Furmans on the Market
The following alumni of the Furman Scholars Program are currently on the academic hiring market.
Colin Bradley '21
Colin's work explores how law structures democratic practice and civic equality. His writing focuses on the constitutional dimensions of labor and election law, general jurisprudence, and private law theory. He is especially interested in the intersection between private law concepts and public law. He recently completed a PhD in Philosophy at Princeton University. His dissertation, Claiming Independence: Essays on Law, Morality, and Equality, supervised by Philip Pettit, develops a novel account of the significance of the republican idea of independence. His work has appeared in the Stanford Law Review, Yale Law Journal Forum, Oxford Studies in Private Law Theory, Political Philosophy, and NYU Law Review, among other places.

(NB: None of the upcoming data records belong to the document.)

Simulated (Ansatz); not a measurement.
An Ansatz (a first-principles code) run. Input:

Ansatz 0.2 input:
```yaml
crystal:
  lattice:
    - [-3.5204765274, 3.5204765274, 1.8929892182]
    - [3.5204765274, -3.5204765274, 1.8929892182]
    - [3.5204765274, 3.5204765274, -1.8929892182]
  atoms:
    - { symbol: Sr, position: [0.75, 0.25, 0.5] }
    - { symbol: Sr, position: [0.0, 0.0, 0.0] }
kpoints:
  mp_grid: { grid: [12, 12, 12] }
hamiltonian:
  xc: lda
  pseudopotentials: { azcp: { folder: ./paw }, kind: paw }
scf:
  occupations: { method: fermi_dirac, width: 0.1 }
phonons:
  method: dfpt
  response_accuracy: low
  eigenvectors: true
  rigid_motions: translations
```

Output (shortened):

Colin received a JD from New York University School of Law, magna cum laude, Order of the Coif, where he was a Furman Academic Scholar and recipient of the Maurice Goodman Memorial Prize, the John Bruce Moore Award for Law and Philosophy, the Leonard M. Henkin Prize for Scholarship on Equal Rights, the Weinfeld Prize for Scholarship in Procedure and Courts, and the Aleta Estreicher Prize for Law Teaching. He earned a BA from the University of Chicago with general honors, as a Student Marshal, and received the Lee Family Prize for Best Essay in Theoretical Philosophy.
For 2024-2025 he clerked for the Honorable Raymond J. Lohier, Jr. of the United States Second Circuit Court of Appeals. During law school, Colin worked as an associate for Altshuler Berzon, LLP, as a legal intern at the NAACP Legal Defense and Educational Fund, and as a research assistant for Professors Cynthia Estlund, Barry Friedman, Samuel Issacharoff, and Trevor Morrison. He also worked as a legal intern on procedural litigation before the US Supreme Court.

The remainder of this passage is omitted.